Github user HyukjinKwon commented on a diff in the pull request:

    https://github.com/apache/spark/pull/16254#discussion_r92137332
  
    --- Diff: core/src/test/scala/org/apache/spark/rdd/PipedRDDSuite.scala ---
    @@ -32,177 +32,172 @@ import org.apache.spark._
     import org.apache.spark.util.Utils
     
     class PipedRDDSuite extends SparkFunSuite with SharedSparkContext {
    +  val envCommand = if (Utils.isWindows) {
    +    "cmd.exe /C set"
    +  } else {
    +    "printenv"
    +  }
     
       test("basic pipe") {
    -    if (testCommandAvailable("cat")) {
    -      val nums = sc.makeRDD(Array(1, 2, 3, 4), 2)
    +    assume(testCommandAvailable("cat"))
    +    val nums = sc.makeRDD(Array(1, 2, 3, 4), 2)
     
    -      val piped = nums.pipe(Seq("cat"))

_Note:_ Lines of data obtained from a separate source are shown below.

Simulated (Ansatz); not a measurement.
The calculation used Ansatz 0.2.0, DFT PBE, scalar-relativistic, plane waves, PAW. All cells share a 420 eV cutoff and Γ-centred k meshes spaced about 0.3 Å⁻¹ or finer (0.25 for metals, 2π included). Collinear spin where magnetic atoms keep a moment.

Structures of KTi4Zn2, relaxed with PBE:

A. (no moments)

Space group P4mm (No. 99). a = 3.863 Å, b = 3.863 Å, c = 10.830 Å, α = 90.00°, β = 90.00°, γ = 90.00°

    +    val piped = nums.pipe(Seq("cat"))
     
    -      val c = piped.collect()
    -      assert(c.size === 4)
    -      assert(c(0) === "1")
    -      assert(c(1) === "2")
    -      assert(c(2) === "3")
    -      assert(c(3) === "4")
    -    } else {
    -      assert(true)
    -    }
    +    val c = piped.collect()
    +    assert(c.size === 4)
    +    assert(c(0) === "1")
    +    assert(c(1) === "2")
    +    assert(c(2) === "3")
    +    assert(c(3) === "4")
       }
     
       test("basic pipe with tokenization") {
    -    if (testCommandAvailable("wc")) {
    -      val nums = sc.makeRDD(Array(1, 2, 3, 4), 2)
    -
    -      // verify that both RDD.pipe(command: String) and RDD.pipe(command: 
String, env) work good
    -      for (piped <- Seq(nums.pipe("wc -l"), nums.pipe("wc -l", Map[String, 
String]()))) {
    -        val c = piped.collect()
    -        assert(c.size === 2)
    -        assert(c(0).trim === "2")
    -        assert(c(1).trim === "2")
    -      }
    -    } else {
    -      assert(true)
    +    assume(testCommandAvailable("wc"))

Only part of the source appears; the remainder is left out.